I took with me from Washington City, a good army saddle, pouches, and horse equipments, in addition to my blankets. It was the evening of May 2d, and the whole army was astir with preparations for the movement ordered for May 4th. The next day I bought a fine sorrel horse of Col. Wm. L. Duff, Chief of Artillery, which he was afraid to ride, for two hundred and fifty dollars in gold; visited the cavalry outposts; learned all I could about the proposed line of march; the topography of the country; and felt myself in readiness for hard field work.

The day and night of May 3d was probably the busiest period I witnessed during the war. Officers and clerks at all general headquarters worked without intermission. Quartermaster and Commissary departments were taxed to the utmost. Ordnance and ammunition supplies had to be provided for every exigency. Cartridge boxes, haversacks and caissons were all filled, fires were burning day and night for many miles in all directions, troops and trains were taking their assigned positions, staff officers and orderlies were galloping in hot haste carrying orders, whilst the rumble of artillery wheels, the rattling and clanking of mule teams and the shouting, song, and laughter of thousands of men, were “faint from farther distance borne.”

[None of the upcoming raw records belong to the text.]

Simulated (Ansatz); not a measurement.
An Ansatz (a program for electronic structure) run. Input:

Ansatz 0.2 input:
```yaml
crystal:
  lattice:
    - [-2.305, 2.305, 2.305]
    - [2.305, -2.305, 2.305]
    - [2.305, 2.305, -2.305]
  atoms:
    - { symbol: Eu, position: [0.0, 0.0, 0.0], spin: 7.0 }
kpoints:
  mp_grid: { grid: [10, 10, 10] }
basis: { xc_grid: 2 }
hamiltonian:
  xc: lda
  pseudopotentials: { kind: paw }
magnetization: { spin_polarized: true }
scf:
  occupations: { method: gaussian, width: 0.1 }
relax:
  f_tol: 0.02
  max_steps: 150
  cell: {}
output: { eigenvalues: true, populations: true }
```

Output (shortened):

All things being in readiness, on the morning of May 4th, the tents were struck at daylight, and the whole army was in motion soon after sunrise, by the various routes assigned them, leading to Germanna and Ely’s fords across the Rapidan. [Col. J. H.] Wilson’s division of Cavalry had kept the country well patrolled from our front to the north bank of the latter stream, for several days. It now took the advance prepared to force a passage of the river, and had with it all necessary appliances for laying ponton bridges at each crossing by the time the infantry and artillery should arrive.

Grant’s headquarters the night of Wednesday, May 4th, was on a knoll on the south bank of the Rapidan, only a few hundred yards from Germanna ford. Troops and trains were hurrying past us all night, and by sunrise next morning the federal army was fairly in position for the great drama which commenced before noon.

It is well to understand that in this campaign Grant decided to operate without any well defined base, as he did in that of Vicksburg. On leaving Culpeper he abandoned his railroad connection with Washington City. He kept in position to make a new base at Fredericksburg if it became necessary or convenient; and transports were loaded with needful supplies at the capital and ordered down the Potomac, in readiness to move up the Rappahannock, or any other navigable stream, as future exigencies might demand. Rations and ammunition were taken with the army, to last till one battle at least had been fought, and the strength of the enemy ascertained. . . .

On taking the positions assigned them, each corps began the hasty construction of field breastworks in front of its first line of battle, and soon had them capable of offering formidable resistance. The face of the country, and character of the growing timber, was found to be the most unfavorable imaginable for offensive operations. The roads were very narrow and tortuous; bounded on both sides with a dense growth of young pine, chinkapin and scrubby oak that rendered the forests in many places almost impenetrable. The pines were low-limbed and scraggy, and the chinkapins the stiffest and bristliest of their species. An advance in line of battle was nearly impossible. Artillery could not be brought into action at all. A few places on the road where there was a small break in the timber were the only places possible for planting batteries. Over three hundred of our cannon lay idle during the whole of this day’s fighting.

The position was admirable for defense, and was selected by Lee instantly on learning that Grant had outmaneuvered him, and gained a crossing of the river without a battle. Many of the ravines were deep and impassable, but a majority of them were not so precipitous but what infantry could cross. The main obstacles the Union troops had to contend against were the thick growth of scrubby timber and the undergrowth of hazelbrush. These prevented the proper handling and alignment of our men, and concealed the enemy’s presence, and the disposition of his forces.

[Cadwallader’s account of the bloody but indecisive Battle of the Wilderness, May 5-7, 1864, adds nothing to what is known about it, except that he questions Grant’s statement that by the 7th Lee had withdrawn within his entrenchments and that nothing but skirmishing took place on that date.]